In an announcement culminating 18 months of negotiations, the cable industry this week agreed to carry public broadcasters' digital multicast signals in addition to their primary HD signal.

The agreement was hammered out by the National Cable and Telecommunications Association (NCTA) and the Association for Public Television Stations and is expected to help create more incentives for public broadcasters to develop multicast channels, usually delivered in standard definition over a broadcasters' DTV signal.

According to the agreement, cable operators will carry a public broadcasters' analog signal, its HD signal and up to four digital multicast signals carried over a cable operators' digital cable service during the digital transition. Other public broadcasters in the same market may elect to be carried on a digital cable system if they have shut off their analog broadcasts. After all the stations in a market are transmitting only digital signals, including commercial, digital cable systems will carry up to four multicast streams of any other public broadcasters in that market.

Following approval by the Boards of Directors for APTS, NCTA and PBS, within 60 days, the agreement must be ratified by public television stations in markets that comprise 80 percent of U.S. television households and by cable system operators representing at least 80 percent of cable subscribers. Cable operators will begin carrying public television station broadcasts within 180 days after ratification. The agreement announced this week does not supersede existing pre-transitional digital carriage agreements. There are currently 365 public television stations in the U.S. At the end of January, cable systems were carrying the digital signals of about 100 public broadcasters.

Calling the agreement "truly historic," APTS President John Lawson said getting cable operators to carry public stations' digital multicast signals had been one of the most important strategic objectives of the association. "Our stations developed extensive plans to use multicasting to provide new programming and services that meet the educational and public safety needs of the communities they serve. This digital agreement enables local stations to focus their resources on developing new digital content with the confidence that cable subscribers in their communities will be able to benefit from these services," he said.

The announcement comes ahead of an expected vote by the FCC on Feb. 10 to settle what is probably the most contentious longstanding hurdle left in the DTV transition -- digital must-carry. The FCC has advocated requiring cable operators to carry broadcasters' main digital signal (along with their analog signals during the transition), but cable operators balk at the prospect of being required to carry broadcasters' secondary, standard definition multicast signals, citing bandwidth concerns. Outgoing FCC Chairman Michael Powell, who is opposed to requiring digital multicast, is attempting to get a majority vote on the commission to deny digital multicast for commercial broadcasters.

Commercial broadcasters have been furiously lobbying Capitol Hill this week to postpone the anticipated Feb. 10 decision. NAB was succinct in its response to the NCTA/APTS agreement.

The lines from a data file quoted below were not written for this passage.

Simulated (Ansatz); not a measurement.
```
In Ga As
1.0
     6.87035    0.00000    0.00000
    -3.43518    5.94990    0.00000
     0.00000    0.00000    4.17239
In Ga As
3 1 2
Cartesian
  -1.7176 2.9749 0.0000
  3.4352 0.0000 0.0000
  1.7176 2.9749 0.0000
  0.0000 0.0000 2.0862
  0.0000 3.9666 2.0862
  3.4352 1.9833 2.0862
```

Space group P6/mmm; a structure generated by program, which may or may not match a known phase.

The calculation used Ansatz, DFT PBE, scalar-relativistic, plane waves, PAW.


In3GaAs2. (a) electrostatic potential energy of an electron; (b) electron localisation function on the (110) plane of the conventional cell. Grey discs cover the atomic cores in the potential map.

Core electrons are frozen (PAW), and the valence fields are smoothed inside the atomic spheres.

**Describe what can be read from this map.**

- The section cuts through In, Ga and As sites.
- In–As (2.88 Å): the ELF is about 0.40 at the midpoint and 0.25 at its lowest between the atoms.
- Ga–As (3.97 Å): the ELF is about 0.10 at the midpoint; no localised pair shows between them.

"Because of government underwriting of PBS, it's easy to see why the cable industry was motivated to reach this tentative agreement," the NAB said in a statement. "By NCTA's own admission, cable gatekeepers are blocking consumer access to the digital and high-definition signals of more than two-thirds of all local television stations. We would hope that NCTA and its members would reconsider their hardline position and use the PBS agreement as a template for negotiating carriage of commercial DTV programming."

Powell said the "monumental marketplace agreement "serves as a testament to both the public broadcast community's commitment to driving the DTV transition and cable operators' willingness to carry compelling digital broadcast programming to its subscribers. I also want to commend Commissioners Adelstein and Abernathy on their efforts to encourage this voluntary industry agreement."